VITEBSK, 11 February (BelTA) - The influence of UNOVIS group of artists on the world artistic culture of the 20th century will be discussed at an international conference in Vitebsk, the organizers told BelTA.
The event, which is one of the main events of the large-scale program of the #UNOVIS100 project, will be held at the Museum of History of the Vitebsk People's Art School on 12-13 February. For the first time, Vitebsk will welcome Kazimir Malevich's grandnephews – Ivona Malevich, Stanislav and Alexander Bogdanov, El Lissitzky's great-granddaughter Valeria Lissitzky. The conference will also be attended by leading researchers of the history of the Russian avant-garde from the State Tretyakov Gallery, curator of Russian art at the Van Abbemuseum in Eindhoven Willem Jan Renders, representatives of the Amsterdam City Museum, Belarusian universities and museums.

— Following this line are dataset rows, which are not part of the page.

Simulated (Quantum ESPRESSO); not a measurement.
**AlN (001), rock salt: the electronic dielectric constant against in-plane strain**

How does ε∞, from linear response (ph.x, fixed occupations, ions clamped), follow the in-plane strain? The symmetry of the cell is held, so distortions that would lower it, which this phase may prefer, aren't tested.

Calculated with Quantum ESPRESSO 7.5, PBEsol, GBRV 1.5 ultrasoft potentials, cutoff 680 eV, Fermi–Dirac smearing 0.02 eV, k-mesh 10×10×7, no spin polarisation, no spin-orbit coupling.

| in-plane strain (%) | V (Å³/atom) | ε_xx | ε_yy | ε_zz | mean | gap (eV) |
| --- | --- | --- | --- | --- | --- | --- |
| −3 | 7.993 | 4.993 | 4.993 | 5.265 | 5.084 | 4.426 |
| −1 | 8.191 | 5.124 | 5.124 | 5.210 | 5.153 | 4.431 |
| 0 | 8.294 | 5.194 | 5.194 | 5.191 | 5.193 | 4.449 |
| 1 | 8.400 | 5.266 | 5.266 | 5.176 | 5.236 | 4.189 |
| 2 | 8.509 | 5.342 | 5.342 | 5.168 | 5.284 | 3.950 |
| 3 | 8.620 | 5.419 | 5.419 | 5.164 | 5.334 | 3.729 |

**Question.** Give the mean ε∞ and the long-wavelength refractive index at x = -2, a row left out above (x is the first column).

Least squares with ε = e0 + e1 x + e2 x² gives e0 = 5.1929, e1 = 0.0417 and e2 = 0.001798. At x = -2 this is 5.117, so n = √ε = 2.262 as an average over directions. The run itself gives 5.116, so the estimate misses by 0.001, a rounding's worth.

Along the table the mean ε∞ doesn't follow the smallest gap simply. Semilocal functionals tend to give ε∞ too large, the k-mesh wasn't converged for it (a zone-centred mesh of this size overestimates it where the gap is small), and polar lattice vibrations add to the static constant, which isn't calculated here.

The conference will examine in detail the phenomenon of UNOVIS, analyze the history and activities of the creative association, the processes of mutual influence of UNOVIS and world art schools of the early 20th century, will conduct a comparative analysis of the art trends of the 20th - 21st centuries. The discussion of contemporary artistic practices and the panel discussion "Publishing projects: History and theory of the avant-garde, innovative art schools of the 20th century, creative portraits" promises to be an interesting event as well.
On 15 February the National Art Museum of Belarus in Minsk will host the country's first solo exhibition by Lazar Khidekel - a native of Vitebsk, a student of Mark Chagall and Kazimir Malevich, one of the youngest founders of UNOVIS. His son, world-famous architect and designer Mark Khidekel and his wife, Doctor of Art History Regina Khidekel will also come to Belarus to participate in the conference and to open the exhibition. The exposition will feature about a hundred original works and documents of UNOVIS.
Another major event of the #UNOVIS100 project will be the night performance SupremStorm due at the Vitebsk Concert Hall at 19:00 on 13 February. The five-hour event will feature artists, designers, musicians, DJs, poets, actors, film directors, and fire performers. On the day of the centenary, in the morning of 14 February, the Museum of History of the Vitebsk People's Art School will host a first-day-of-issue dedication ceremony for a stamped envelope issued by the Belarusian postal service Belpochta to celebrate the occasion.
An exhibition of works by David Yakerson, the head of a sculpture workshop at the school and one of the UNOVIS prominent figures, opened at the Museum of History of the Vitebsk People's Art School ahead of the anniversary celebrations. The exhibition “David Yakerson. #UNOVIS100” demonstrates sketches of Vitebsk decorations for the 1918 celebrations of the October Revolution, suprematist compositions, plaster models of Vitebsk monuments to Karl Marx and Karl Liebknecht (1920), and pencil sketches of the city landscapes. The exhibition will be on view till the end of March.
“UNOVIS is our national legacy that integrates our culture into the European and world culture. Recognition and glorification of these names in their native land will help make the name UNOVIS as popular as the Bauhaus. After a hundred years, people in Belarus will get an opportunity to see unique works created in Vitebsk in the 1920s with their own eyes,” Director of the Belarusian-Jewish Cultural Heritage Center Zakhar Dudinsky said.
The centennial anniversary of the famous UNOVIS group of artists, founded in Vitebsk on the initiative of Kazimir Malevich, will be marked on 14 February. The Belarusian-Jewish Cultural Heritage Center, the Museum of History of the Vitebsk People's Art School, and A1 company have launched the #UNOVIS100 project dedicated to the history of the first school of suprematism in the world to celebrate the anniversary.